Since bias knows no boundaries, Manusmriti not only expounds the social distance between the upper and lower castes, but it also delineates the status of women by curbing their rights. It lists guidelines for men in selecting marriage partners and puts a stamp of their superiority by creating gender inequality.
In chapter 3 with numbered paragraphs here it is what Manusmriti prescribes:
8. One should not marry women who have reddish hair, redundant parts of the body [such as six fingers], one who is often sick, one without hair or having excessive hair and one who has red eyes.
9. One should not marry women whose names are similar to constellations, trees, rivers, those from a low caste, mountains, birds, snakes, slaves or those whose names inspire terror.
10. Wise men should not marry women who do not have a brother and whose parents are not socially well known.
11. Wise men should marry only women who are free from bodily defects, with beautiful names, grace/gait like an elephant, moderate hair on the head and body, soft limbs and small teeth.
61. For if the wife is not radiant with beauty, she will not attract her husband; but if she has no attractions for him, no children will be born.
62. If the wife is radiant with beauty, the whole house is bright; but if she is destitute of beauty, all will appear dismal.
147. By a girl, by a young woman, or even by an aged one, nothing must be done independently, even in her own house.
148. In childhood a female must be subject to her father, in youth to her husband, when her lord is dead to her sons; a woman must never be independent.

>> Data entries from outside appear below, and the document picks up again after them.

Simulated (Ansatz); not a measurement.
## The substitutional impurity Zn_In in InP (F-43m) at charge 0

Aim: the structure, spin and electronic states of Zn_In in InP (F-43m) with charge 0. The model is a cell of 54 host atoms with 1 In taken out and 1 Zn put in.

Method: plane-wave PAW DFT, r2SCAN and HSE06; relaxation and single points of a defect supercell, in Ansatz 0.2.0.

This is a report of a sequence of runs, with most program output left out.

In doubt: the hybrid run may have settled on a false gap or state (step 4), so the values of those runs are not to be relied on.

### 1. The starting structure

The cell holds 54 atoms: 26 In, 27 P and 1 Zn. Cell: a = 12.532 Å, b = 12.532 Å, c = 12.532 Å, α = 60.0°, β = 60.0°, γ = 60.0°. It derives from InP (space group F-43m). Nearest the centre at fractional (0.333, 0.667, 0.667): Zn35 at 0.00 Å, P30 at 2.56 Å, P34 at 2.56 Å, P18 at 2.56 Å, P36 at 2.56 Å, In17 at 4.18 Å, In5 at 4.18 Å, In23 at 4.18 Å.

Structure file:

149. She must not seek to separate herself from her father, husband, or sons; by leaving them she would make both (her own and her husband’s) families contemptible.
150. She must always be cheerful, clever in (the management of her) household affairs, careful in cleaning her utensils, and economical in expenditure.
151. Him to whom her father may give her, or her brother with the father’s permission, she shall obey as long as he lives, and when he is dead, she must not insult (his memory).
154. Though destitute of virtue, or seeking pleasure (elsewhere), or devoid of good qualities, (yet) a husband must be constantly worshipped as a god by a faithful wife.
155. No sacrifice, no vow, no fast must be performed by women apart (from their husbands); if a wife obeys her husband, she will for that (reason alone) be exalted in heaven.
156. A faithful wife, who desires to dwell (after death) with her husband, must never do anything that might displease him who took her hand, whether he be alive or dead.
160. A virtuous wife who after the death of her husband constantly remains chaste, reaches heaven, though she has no son, just like those chaste men.
161. But a woman who from a desire to have offspring violates her duty towards her (deceased) husband, brings on herself disgrace in this world and loses her place with her husband (in heaven).
And in Chapter 9 Manusmriti further explicates under each numbered paragraphs that:
3. Her father protects (her) in childhood, her husband protects (her) in youth, and her sons protect (her) in old age; a woman is never fit for independence.
10. No man can completely guard women by force, but they can be guarded by the employment of the (following) expedients:
11. Let the (husband) employ his (wife) in the collection and expenditure of his wealth, in keeping (everything) clean, in (the fulfillment of) religious duties, in the preparation of his food, and in looking after the household utensils.
29. She who, controlling her thoughts, speech, and acts, violates not her duty towards her lord, dwells with him (after death) in heaven, and in this world is called by the virtuous a faithful (wife, sadhvi).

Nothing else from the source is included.